In what amounts to faint praise for the strength of the physical book NPD reported that print book sales rose 1.9 percent in 2017, less than the 3 percent growth posted in 2013-2016. NPD tracks book sales in the US.
“Returning from the huge sales of ‘Harry Potter and the Cursed Child’ in 2016, and the rise of adult coloring books, last year’s book sales growth was more modest than the industry has seen in recent years,” said Kristen McLean, books industry analyst for The NPD Group. “Big blockbusters are both a blessing and a curse for the book publishing industry. In the years where they hit, they drive tremendous success for publishers; but afterwards the inevitable drop in sales back towards normal feels like a loss. It is a feast or famine phenomenon, if no blockbusters emerge to take their place the following year.”
What does this mean for readers? First it shows us that physical book sales stall in the absence of any single blockbuster – usually a kid’s title – to buoy the market. Further, children’s books are the last refuge of the print publisher.

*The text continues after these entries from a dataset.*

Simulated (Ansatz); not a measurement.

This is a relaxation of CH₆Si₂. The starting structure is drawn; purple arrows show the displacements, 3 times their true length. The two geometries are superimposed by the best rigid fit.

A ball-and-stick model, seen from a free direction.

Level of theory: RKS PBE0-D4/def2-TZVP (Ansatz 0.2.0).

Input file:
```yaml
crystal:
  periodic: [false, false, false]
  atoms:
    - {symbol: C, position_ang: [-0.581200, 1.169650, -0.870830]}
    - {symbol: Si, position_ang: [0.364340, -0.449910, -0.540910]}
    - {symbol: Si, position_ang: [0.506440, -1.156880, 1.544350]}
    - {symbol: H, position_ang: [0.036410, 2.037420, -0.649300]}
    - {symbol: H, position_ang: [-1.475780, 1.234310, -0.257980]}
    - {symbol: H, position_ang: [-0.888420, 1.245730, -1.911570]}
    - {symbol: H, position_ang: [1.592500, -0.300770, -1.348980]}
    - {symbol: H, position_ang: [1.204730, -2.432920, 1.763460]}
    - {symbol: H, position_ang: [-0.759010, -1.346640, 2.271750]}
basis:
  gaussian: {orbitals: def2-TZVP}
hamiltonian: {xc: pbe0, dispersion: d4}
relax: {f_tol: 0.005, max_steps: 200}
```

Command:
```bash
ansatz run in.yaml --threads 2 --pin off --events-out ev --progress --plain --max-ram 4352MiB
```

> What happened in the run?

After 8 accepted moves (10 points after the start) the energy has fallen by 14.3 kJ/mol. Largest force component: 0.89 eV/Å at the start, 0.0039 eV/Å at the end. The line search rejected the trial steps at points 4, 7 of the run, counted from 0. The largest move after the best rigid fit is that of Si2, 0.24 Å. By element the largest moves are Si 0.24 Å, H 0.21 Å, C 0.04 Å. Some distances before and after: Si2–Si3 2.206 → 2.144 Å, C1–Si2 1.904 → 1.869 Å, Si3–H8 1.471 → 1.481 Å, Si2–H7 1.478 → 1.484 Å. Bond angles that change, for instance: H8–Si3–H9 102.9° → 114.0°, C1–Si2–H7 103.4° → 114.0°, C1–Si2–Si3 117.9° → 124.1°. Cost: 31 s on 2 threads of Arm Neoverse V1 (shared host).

“Children’s books continued to thrive with a 3 percent boost in 2017, led by R.J. Palacio’s ‘Wonder’ and Jeff Kinney’s ‘Diary of a Wimpy Kid #12: The Getaway.'” the NPD wrote. “There were lifts in early childhood books, with 11 percent year-over-year growth in board books and 20 percent growth in graphic novels, tied to the success of Dav Pilkey’s Dog Man series.”
NPD doesn’t supply any numbers nor did it compare print sales to digital but this sort of flat to slow growth doesn’t bode well for fans of the printed word.